RowDetr-v2 is an advanced implementation of the RowDetr framework for end-to-end crop row detection using polynomial representations. This repository provides the official code for the paper "RowDetr: End-to-End Crop Row Detection Using Polynomials", published in Smart Agricultural Technology (2025).
Crop row detection is essential for enabling autonomous robots to navigate in GPS-denied agricultural environments, particularly under the canopy where occlusions, gaps, and curved rows pose significant challenges to traditional vision-based methods. RowDetr-v2 addresses these limitations by leveraging attention mechanisms and polynomial-based modeling to achieve robust, post-processing-free detection.
Key features:
- End-to-end detection: No manual post-processing required.
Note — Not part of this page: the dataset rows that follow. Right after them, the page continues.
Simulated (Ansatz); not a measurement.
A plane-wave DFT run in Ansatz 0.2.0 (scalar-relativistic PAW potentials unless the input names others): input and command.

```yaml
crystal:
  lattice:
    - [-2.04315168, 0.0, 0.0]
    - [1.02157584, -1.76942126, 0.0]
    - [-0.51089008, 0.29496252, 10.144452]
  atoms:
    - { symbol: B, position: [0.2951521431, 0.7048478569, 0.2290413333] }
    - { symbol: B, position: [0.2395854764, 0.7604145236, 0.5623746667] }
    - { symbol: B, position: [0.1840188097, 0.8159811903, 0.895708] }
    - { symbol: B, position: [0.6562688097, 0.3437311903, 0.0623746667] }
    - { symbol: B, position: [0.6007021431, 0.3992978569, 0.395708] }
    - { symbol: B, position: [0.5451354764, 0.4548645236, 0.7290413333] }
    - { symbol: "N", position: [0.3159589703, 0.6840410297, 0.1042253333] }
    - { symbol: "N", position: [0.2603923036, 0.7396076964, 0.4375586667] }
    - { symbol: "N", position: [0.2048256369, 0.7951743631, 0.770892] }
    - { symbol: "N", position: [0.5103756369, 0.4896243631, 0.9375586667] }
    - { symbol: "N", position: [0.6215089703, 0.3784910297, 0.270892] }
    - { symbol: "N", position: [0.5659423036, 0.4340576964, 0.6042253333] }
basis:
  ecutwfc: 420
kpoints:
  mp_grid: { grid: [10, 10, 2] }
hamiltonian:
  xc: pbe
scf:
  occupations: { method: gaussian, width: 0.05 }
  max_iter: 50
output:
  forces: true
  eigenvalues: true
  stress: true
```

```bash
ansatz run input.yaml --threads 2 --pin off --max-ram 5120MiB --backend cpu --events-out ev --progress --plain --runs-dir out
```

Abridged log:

- Polynomial parameterization: Represents crop rows as smooth polynomials for accurate curve fitting.
- Attention-based architecture: Utilizes transformer mechanisms for global context understanding.
- GPS-denied robustness: Optimized for under-canopy scenarios with heavy occlusions.
- Python 3.11
- CUDA-enabled GPU (recommended for training/inference)
- Conda package manager
-
Clone the repository:
git clone https://github.com/r4hul77/RowDetr-v2.git cd RowDetr-v2 -
Create and activate a Conda environment:
conda create -n RowDetr python=3.11 conda activate RowDetr
-
Install dependencies:
pip install mmengine conda install pytorch==2.4.0 torchvision==0.19.0 torchaudio==2.4.0 pytorch-cuda=12.1 -c pytorch -c nvidia conda install nvidia/label/cuda-12.1.0::cuda-toolkit pip install mmcv==2.2.0 -f https://download.openmmlab.com/mmcv/dist/cu121/torch2.4/index.html pip install timm pip install scipy pip install sortedcontainers pip install onnx pip install onnxscript pip install future tensorboard
-
(Optional) Install in development mode:
pip install -e .
The implementation uses the Crop Row Detection Dataset, specifically collected and labeled to overcome challenges in under-canopy environments. The dataset includes images and JSON annotations for train/test/validation splits.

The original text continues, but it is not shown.